Saturday, 8 September 2012

Hans Camenzind tribute

I'd like to share a few pictures taken from my current electronics file.It's one of those big ring-binders like you use at work. I've lost the original one I started 25 years ago when I first picked up a silicon chip, it had many many more similar scribbles to the one below. The 555 and then closely followed by the 741 were the 1st chips I got to play with, next came the 4017, 4011, CA3130 (that's a CMOS 741) and many more. But without the ubiquitous 555 none of this would have happened. My thanks to Hans Camenzind.
Hans Camenzind, Father of the NE555, Dies at the Age of 78
Walton Cocroft-esque voltage doubler using 555.
Annotated 1st page of the Fairchild datasheet (Signetics were the first manufacturer of the 555)

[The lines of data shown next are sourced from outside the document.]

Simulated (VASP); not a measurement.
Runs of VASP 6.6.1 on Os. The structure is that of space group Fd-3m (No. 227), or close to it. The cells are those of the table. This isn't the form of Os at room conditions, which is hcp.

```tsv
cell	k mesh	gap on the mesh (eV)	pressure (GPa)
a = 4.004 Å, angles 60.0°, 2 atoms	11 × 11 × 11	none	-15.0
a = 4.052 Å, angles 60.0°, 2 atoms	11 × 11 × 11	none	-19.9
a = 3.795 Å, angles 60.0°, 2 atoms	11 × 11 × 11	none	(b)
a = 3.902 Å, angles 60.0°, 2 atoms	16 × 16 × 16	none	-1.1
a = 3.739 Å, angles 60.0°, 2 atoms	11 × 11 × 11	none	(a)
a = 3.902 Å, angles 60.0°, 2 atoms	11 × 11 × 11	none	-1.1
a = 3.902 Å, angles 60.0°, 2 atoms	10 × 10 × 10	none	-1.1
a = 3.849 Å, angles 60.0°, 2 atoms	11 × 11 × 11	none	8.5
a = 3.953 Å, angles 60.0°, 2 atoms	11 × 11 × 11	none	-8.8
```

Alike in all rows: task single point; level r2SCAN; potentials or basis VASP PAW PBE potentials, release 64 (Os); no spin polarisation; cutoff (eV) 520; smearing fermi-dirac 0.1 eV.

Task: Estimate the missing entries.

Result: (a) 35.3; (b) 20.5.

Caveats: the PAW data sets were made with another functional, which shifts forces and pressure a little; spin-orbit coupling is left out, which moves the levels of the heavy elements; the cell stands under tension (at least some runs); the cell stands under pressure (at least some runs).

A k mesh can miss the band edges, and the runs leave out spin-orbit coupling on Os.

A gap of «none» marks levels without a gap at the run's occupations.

It took me a moment to sketch up the rough outline of a voltage regulator (down-buck) I build in 1986 at school. It relies on the really fast 555 chips' switching speed to saturate a bank of 4 parallel connected 2n3055s. I matched the 2n3055s to run in parallel for equal dissipation which took about a day to temperature test. (This involves wirring 4 transistors up in a test circuit and seeing which ones get hottest, keep those to one side. Repeat with some other transistors, until you have 4 with pretty similar gain characteristics for a set load.) They drive a choke in switched mode, and OK I used a zener and an LM741 as well in the enable circuit to turn the oscillator on and off when the output falls. I cannot remember what frequency I had the 555 at, sorry. It did have a 12Amp 12V transformer, and was able to provide really smooth regulation for 0-12v at up to about 5 amps. It would still control a 10Amp short circuiting load cleanly, so long as the switching noise was not a concern. This circuit was mounted in a Hamrads enclosure and was used in a school lab to charge lead-acid batteries, and even double as a battery on account it was able to run cool even under heavy loads provided by student abuse. The 4 2n3055's in a bank bank are never in the area between on and off for long, and thus they never dissipate much heat.

(Not my original diagram from 1986, I lost that)
A note to anyone doing this at home, the output smoothing cap needs to be about 2000 uf, and you probably want a lot of small ones in parallel to make the value up, because they do get hot.